I came up with this exciting novel idea. I thought it was DA-bomb-dot-com. A girl is really the daughter of a futuristic secret agent and is randomly sent to live with people that she doesn't know. Like the typical teen novel, she's sent to the middle of nowhere in Oregon. She goes through an "I-hate-my-dad" phase for 5 pages, then she and her new BFF sneak across the state to go to a masquerade.
Yeah, I know, it always has to have a masquerade scene. (I was obsessed with Phantom of the Opera...still might be).
Before they carry out their plan she goes to this teen bonfire and meets this mysterious sexy ultra fabulous dude that she feels she knows even though he doesn't say two words to her. He gives her a smoldering look. I think she faints or something. It turns out that he's a secret agent who's been tasked by her father to pretty much stalk her for the last ten years or so as "protection" (and somehow I thought that would be romantic). For some reason, her Dad realizes that his daughter will rebel and go to this dance, so he tells the secret agent to follow her there and slip some drugs into her drink, kidnap her, then to blow the dance hall up. Little does dear old Dad know that Zane (secret agent) will do all of these things, but he is working with the bad guys.
(The "blow it up" part was in the original draft. Then I realized how absurd that was, so I decided that the "bad guys made him do it." Still, he blew the friggin' place up).

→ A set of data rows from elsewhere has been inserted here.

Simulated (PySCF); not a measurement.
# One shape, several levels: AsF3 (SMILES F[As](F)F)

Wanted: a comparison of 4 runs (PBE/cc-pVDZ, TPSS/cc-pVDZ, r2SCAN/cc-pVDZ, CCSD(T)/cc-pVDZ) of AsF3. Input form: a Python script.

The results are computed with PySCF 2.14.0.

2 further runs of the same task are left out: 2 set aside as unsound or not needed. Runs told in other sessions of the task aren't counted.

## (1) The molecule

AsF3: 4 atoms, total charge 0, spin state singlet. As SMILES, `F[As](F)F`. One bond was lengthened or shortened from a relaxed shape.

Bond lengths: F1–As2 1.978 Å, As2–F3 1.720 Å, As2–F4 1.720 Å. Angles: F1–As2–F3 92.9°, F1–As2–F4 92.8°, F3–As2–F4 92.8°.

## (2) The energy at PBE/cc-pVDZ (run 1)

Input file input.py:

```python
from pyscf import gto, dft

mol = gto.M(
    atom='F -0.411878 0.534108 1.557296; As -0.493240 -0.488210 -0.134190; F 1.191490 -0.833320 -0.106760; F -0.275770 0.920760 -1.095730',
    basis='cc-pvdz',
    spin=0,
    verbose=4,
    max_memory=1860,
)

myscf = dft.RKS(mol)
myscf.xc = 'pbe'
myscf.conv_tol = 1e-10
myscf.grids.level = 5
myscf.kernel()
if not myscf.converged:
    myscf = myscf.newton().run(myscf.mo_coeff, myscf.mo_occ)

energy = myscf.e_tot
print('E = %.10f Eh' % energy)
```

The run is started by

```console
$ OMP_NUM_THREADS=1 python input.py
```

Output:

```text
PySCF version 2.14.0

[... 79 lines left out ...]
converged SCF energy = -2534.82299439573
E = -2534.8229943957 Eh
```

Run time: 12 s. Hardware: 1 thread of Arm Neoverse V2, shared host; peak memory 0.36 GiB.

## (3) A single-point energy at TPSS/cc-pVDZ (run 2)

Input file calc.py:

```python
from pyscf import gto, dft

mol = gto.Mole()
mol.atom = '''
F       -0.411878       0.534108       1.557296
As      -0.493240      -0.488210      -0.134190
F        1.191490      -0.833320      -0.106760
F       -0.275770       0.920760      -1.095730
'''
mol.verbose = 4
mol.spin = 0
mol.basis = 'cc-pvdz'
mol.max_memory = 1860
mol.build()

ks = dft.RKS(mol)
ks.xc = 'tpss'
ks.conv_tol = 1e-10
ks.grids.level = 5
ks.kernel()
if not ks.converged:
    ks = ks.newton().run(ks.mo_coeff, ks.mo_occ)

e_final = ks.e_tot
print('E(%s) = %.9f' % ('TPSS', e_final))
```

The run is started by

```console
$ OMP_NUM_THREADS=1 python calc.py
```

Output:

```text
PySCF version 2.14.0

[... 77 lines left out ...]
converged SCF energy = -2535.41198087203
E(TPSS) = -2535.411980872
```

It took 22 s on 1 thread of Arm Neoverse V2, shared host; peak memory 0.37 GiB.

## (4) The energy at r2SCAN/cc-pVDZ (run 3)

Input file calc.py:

So they go to the ball and he's there and she's there and they're all like "LA LA LA let's dance!" and have a little assassin party. He takes her onto the balcony and does the creepy drug-in-the-drink thing and then decides that he will scale the wall with the unconscious girl to get out of the place in order to be more dramatic. He drives away as the place explodes, and then the two of them are launched into the middle of this really redundant wilderness journey toward the bad guy's lair. (Why it had to take place through the wilderness instead of by...say...car; I have yet to understand). Though, there is a predictable change of heart when Mr. Mysterious and Sarah (the one-dimensional Mary Sue) fall in love and they decide to simply walk the other direction.
And I'm not making this up. When he decides not to be a bad guy anymore, they actually start walking in the other direction.
And once again, I still thought this was all very romantic. Thank God I have sense now thanks to Jesus, Austen, and the Brontë Sisters.
As I wrote it, I made my Dad read it. My
Dad. I wanted someone, anyone to think it was good. The expressions on his face read a mixture of pride and confusion as he read it. I made pretty much everyone I knew read it. I thank many of them for softening the blow, and I'm grateful that many of them never actually got around to reading it.
I know that I am my absolute worst critic. There are a lot of people who had very kind words to say about this story. And, without it I don't think I would have found the strength to improve myself so much (or that I would have even
known to improve myself). I probably wouldn't have written Midnight's Song. But, still, this book was pretty...bad. It wasn't original, it had many many many plot holes (that were not even smoothed over in a believable way). Not to mention that I had very little knowledge of characterization or...grammar.
There was also a part where Zane led Sarah through this tunnel, grabbing her hand and using his other to guide them by torchlight. When my friends read it, they said the only thing missing was a horse. (If you're a Phan, you know exactly what I'm talking about). Oh yeah, and at the end of the tunnel, she faints. *SO DRAMATIC*
I thought the word "fumble" was "thumble." That was the word I used in the story. I thought that the biggest cliff hanger ever would be making somebody get pregnant. I mean, there were some interesting themes, technologies, and situations that I explored - but it was thrown together by someone that I don't even think was really myself (even though it was). IT WASN'T ME, I TELL YOU, IT WAS MY EVIL TWIN! (Because every good story has to have one, right?)
Monica, my literary confidant, was one of the first people to read the finished product. Of course there were things she might have liked...but she really didn't say much about it. I knew that must not have been a good sign, but I didn't figure that out until months later. When I gave her Midnight's Song, she admitted to me..."Yeah, your writing has really improved a lot." And, the great part is that it made her giddy : )
I will say that one of the greatest compliments I've ever received about Renegade was from a friend at church who read it and actually enjoyed it. If I remember correctly it was: "I loved it so much, it was like Avatar and Phantom of the Opera
combined!" So, maybe there really was something there. Regardless, I've improved a lot since then. I think that by being open about the things that are not-so-good, I can be better at the things that really are :) So there is my confession. Hope it made you laugh at least a little bit.